I don't understand why some people think that giving in is a form of manipulation. It's really just idiocy. One of my classmates was telling me the other night about one of her ex-boyfriends. She was telling me about how manipulative he was and what she was doing in retaliation. If you can even call it that. She decided that she would be annoying and clingy to make him go away. She basically played into his hands. Did everything that he wanted her to. Became his little bitch. And then she is goes on about how she made his life a living hell so that he would leave. Yet he had demoralized her to the point where she could no longer do anything on her own.
And she was proud of this.
At least that was the impression that I got from her.
I hesitate to call her a friend for this and quite a few other facts. She is very...closed-minded. Pathetic, to say in the least, and quite simple. Nice to debate with though. It's nice to find someone who sticks to their guns and doesn't group think. Even if they are stuck in the proverbial box.
After she tells me about this story (before hand I had mentioned that I am quite good at manipulating situations and people), she asks me to manipulate some random fact out of her. I told her frankly that if I am manipulating, I spend weeks to months with one single thing. Impatience is a virtue that I have the privilege to behold, so if I want to know a random fact, I will just ask very bluntly. I wouldn't go through the trouble of trying to get an idea into someone's head or making them do what I want for something trivial or pointless.
She, I do believe, thinks that I'm full of bullshit.
Which is precisely what I want her to believe. Ah, that joys of establishing doubt. One of the easiest ideas to manipulate.
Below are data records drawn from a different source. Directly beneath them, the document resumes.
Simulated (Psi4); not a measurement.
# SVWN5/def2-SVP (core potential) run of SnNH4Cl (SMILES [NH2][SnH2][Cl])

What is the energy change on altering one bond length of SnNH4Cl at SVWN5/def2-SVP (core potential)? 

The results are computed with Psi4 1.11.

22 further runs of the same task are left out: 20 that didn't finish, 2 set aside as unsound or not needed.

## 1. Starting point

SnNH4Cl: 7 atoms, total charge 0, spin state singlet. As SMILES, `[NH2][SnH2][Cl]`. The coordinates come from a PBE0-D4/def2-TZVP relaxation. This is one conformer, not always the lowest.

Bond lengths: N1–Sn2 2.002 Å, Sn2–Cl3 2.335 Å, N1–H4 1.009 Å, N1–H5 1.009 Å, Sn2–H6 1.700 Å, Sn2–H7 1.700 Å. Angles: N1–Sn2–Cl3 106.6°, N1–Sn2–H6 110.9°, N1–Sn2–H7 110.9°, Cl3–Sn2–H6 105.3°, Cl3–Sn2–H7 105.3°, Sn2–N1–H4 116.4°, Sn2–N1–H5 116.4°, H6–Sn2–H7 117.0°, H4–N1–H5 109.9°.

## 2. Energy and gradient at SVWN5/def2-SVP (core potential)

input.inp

I have also shown her that I possess intelligence. We did math homework together. She copied my work and I ended up not only correcting her homework, but answering all the questions that I had about our previous assignment in doing so. And she is the one going into engineering. This worries me slightly, but isn't of too much concern to me.
Enough of my infernal ranting. I needed to get this sorted in my mind before tonight. So that I'm not talking gibberish and bitching at the bar and confusing everyone.
I will leave you with this though, dear readers: there is no box.